"Sonny's Corner" is a regular column in Prairie Fire, featuring commentary on civil rights and justice issues. Our friend and Omaha colleague, Joseph P. "Sonny" Foster, died suddenly at age 54 in August 2005. He left an uncompleted agenda, as did many of our civil rights and justice mentors and heroes. We shall attempt to move forward on that unfinished agenda through this column.
Each week as I read the newspapers, I am amazed at a number of anomalies that reflect our past and paint the realities of our current conditions. Sometimes those issues are based upon everyday events in front of our faces. In one of my African-American classes, the students received the results of their mid-term exams. Many did not do as well as they had expected. Nevertheless, what is to be expected when students have no semblance of African-American culture or history? Whites grow up in a system that is packed full of white privilege, and when they encounter an Afrocentric person, many have no ability to engage in that worldview.

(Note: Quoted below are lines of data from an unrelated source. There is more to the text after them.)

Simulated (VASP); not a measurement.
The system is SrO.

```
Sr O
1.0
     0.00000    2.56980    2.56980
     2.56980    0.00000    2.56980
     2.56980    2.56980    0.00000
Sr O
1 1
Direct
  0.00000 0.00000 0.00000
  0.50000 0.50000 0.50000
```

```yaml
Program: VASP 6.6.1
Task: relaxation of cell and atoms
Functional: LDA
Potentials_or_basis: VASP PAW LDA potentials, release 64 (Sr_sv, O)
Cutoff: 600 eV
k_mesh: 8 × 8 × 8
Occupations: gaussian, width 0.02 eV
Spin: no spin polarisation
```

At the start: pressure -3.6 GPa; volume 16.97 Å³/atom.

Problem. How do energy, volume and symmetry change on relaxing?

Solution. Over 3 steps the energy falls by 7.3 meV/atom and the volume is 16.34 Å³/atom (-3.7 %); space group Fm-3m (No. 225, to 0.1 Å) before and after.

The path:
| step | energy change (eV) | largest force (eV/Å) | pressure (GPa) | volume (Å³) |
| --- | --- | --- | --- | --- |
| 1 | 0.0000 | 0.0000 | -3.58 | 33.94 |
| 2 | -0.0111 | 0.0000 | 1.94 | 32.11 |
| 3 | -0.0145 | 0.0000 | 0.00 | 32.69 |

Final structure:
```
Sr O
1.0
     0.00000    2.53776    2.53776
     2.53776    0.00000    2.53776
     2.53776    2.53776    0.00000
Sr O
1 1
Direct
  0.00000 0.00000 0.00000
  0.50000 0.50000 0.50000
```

As I distributed the graded exam, I shared with students that I would be collecting the exams back because I reuse some of the questions on future exams. This is similar to other professional exams drafters where the drafters reuse their questions. Why not recycle exam questions when most of the content will be repeated for the next class? As I started to collect the exam, I noted that one student had torn his exam into four pieces and set it on the desk in front of him. I asked him why he had torn up the exam in spite of my asking students to return the exam after they had reviewed their scores. His response was that he was disappointed in the results and did not like the exam. In my 20 years of teaching as an adjunct, I have never encountered a student who illustrated such behavior.
Each week I expect students to submit e-mail reaction journals on the content of the class readings and lectures and also on things that they normally might not want to share in class with other students. Race is such a difficult subject for many people, and the school of thought that advocates being “color blind” is the mentality promoted by institutions. The student in question is a good student in terms of all other engagements in this class—such as the class discussions—and he offered salient comments on this exam in the journal, as well as in his reaction after I probed him about that behavior in class. His comments were that he considered the exam trivial and that many of the exam questions did not get to the essence of the course. It is not uncommon for white students to think they know more about racism and the African experience. This same student has repeatedly labeled some of the guest speakers as racists toward African-American culture because of some of the comments they have made about oppression and historical experiences, as well as their personal observations.
I have asked students not to use the term racist to describe people of color in a society that practices supremacy and overt apartheid. If one looks at the local census data, the city of Omaha is 31 percent people of color. Nevertheless, some of the elite, smug individuals like projecting onto the victims of so-called democracy their perspective of victimhood. This is similar to the bankers on Wall Street who stole billions of dollars while getting public bailouts and still collected bonuses for their incompetence.
When I ask students each semester if this is their first course dealing with diversity and African-Americans, or if I am their first African-American teacher, the majority of them respond yes. There lies the problem. We live in a diverse city, where most of the students have attended public institutions where taxpayer funds are utilized. For many of us, our race-based and -imposed speeding or traffic infractions are handed out by a police force that despises African-Americans and people of color. We are taxed either directly or indirectly by being required to support systems that offer no semblance of justice or equal employment opportunities for people of color. The State of Nebraska Department of Labor will not collect unemployment data by race because it will illustrate a public and private apartheid system.
I intend to ask my state senator if she will introduce legislation next session that requires any private or public institution that uses public funds in the city of Omaha to reflect the same demographics as that of the community or population served by that institution. Why are organizations able to acquire nonprofit status when clearly they are fraternities or clubs, or serving only members of their group? If I help send my future grandson or granddaughter to parochial schools, the schools should practice some form of diversity in order to get public funds. Many of these gated elite institutions are located only a few blocks from where there are large unemployed populations of people of color, and they refuse to hire them because of a myriad of dubious reasons.